The University of Florida is preparing to hire US Senator Ben Sasse of Nebraska as its next president, an established academic known in politics as one of the few major Republican critics of Donald Trump.
The presidential search committee at the 60,000-student flagship institution in the nation’s third-largest state named Dr Sasse its sole finalist, and he told reporters that he plans to quit the Senate to take the job.
While currently a politician, Dr Sasse brings an extensive academic career that includes degrees from Yale and Harvard universities, and time as a faculty member at Yale and the University of Texas, and as president at Midland University.
In interviews, the 50-year-old senator made clear his excitement at the prospect of leading one of the nation’s top-ranked institutions, with plans to focus it on improving affordability and job-market readiness.
“The single biggest challenge our nation faces is the radical disruption of work,” the senator said in remarks distributed by the University of Florida. “Lifelong work in one sector will never again be the norm for most Americans, and therefore lifelong learning must necessarily become the norm for most Americans.”

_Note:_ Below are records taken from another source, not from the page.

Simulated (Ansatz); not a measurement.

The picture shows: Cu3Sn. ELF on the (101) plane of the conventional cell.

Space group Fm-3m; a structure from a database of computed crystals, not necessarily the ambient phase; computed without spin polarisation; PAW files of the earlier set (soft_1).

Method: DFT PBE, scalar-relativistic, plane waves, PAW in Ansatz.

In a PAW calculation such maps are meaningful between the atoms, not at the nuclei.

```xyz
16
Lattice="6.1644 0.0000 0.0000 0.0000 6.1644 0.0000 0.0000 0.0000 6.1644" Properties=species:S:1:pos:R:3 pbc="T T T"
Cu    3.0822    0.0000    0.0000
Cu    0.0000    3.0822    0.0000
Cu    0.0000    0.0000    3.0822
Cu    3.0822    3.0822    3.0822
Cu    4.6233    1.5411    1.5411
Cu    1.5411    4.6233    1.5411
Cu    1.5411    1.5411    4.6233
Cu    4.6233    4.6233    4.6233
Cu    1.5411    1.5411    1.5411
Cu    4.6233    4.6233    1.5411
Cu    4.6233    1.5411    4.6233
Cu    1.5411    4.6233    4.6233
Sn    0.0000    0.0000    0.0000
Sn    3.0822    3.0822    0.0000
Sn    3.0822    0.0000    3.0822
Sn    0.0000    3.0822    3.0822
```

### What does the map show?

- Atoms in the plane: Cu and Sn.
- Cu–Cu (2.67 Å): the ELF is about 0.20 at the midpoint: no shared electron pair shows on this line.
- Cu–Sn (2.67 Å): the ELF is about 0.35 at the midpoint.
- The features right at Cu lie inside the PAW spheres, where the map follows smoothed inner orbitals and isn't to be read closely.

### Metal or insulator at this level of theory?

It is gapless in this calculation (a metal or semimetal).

The eight-year senator also comes to a position steeped in political intrigue. Florida’s governor, Ron DeSantis, is considered a leading contender for the US presidency in 2024, thanks in part to a reputation for Trump-style attacks on academic expertise. And the university’s current president, Kent Fuchs, announced his move into a faculty position after numerous incidents of political interference that included Mr DeSantis subjecting students and faculty to tests of personal viewpoints, and trying to bar academic staff from countering the state in courtroom testimony.
That politicisation included a new state law that keeps secret the key early stages of the presidential selection process at any public university in Florida. Yet Dr Sasse, despite the reputation he gained in the Trump administration for standing up to a partisan populist – raising published speculation that he too might consider a presidential run in 2024 – reportedly was guided through the university’s application process by the governor’s chief of staff. Mr DeSantis also issued a public statement praising Dr Sasse’s selection.
The choice of Dr Sasse also means that the state’s top four public universities – after all facing leadership vacancies in the past couple years, stoking fears of political meddling – are largely ending up with career academics. The one exception is Rhea Law, a Republican-connected lawyer who has shown some success in convincing University of South Florida faculty that she is prioritising academic concerns.
University of Florida faculty gave a mixed initial appraisal of Dr Sasse, with expressions of faith in his ability to defend academic freedom tempered by a desire to first see him perform.
Like Mr DeSantis, Dr Sasse is a sharp critic of US higher education. But unlike the generally partisan character of the governor’s attacks, the senator has emphasised the need for universities to enhance social mobility and expand intellectual curiosity, with the liberal arts an essential element.
He was one of seven Republican senators to vote to remove Mr Trump from office after the president’s second impeachment trial, following the January 6 attack on the Capitol.
Dr Sasse is scheduled next week to visit the campus in Gainesville, and to be interviewed early next month by the university’s board of trustees. He just won re-election in 2020 to a second six-year term in the US Senate, meaning Nebraska’s Republican governor would pick a replacement ahead of a special election to fill the seat on a permanent basis in 2024.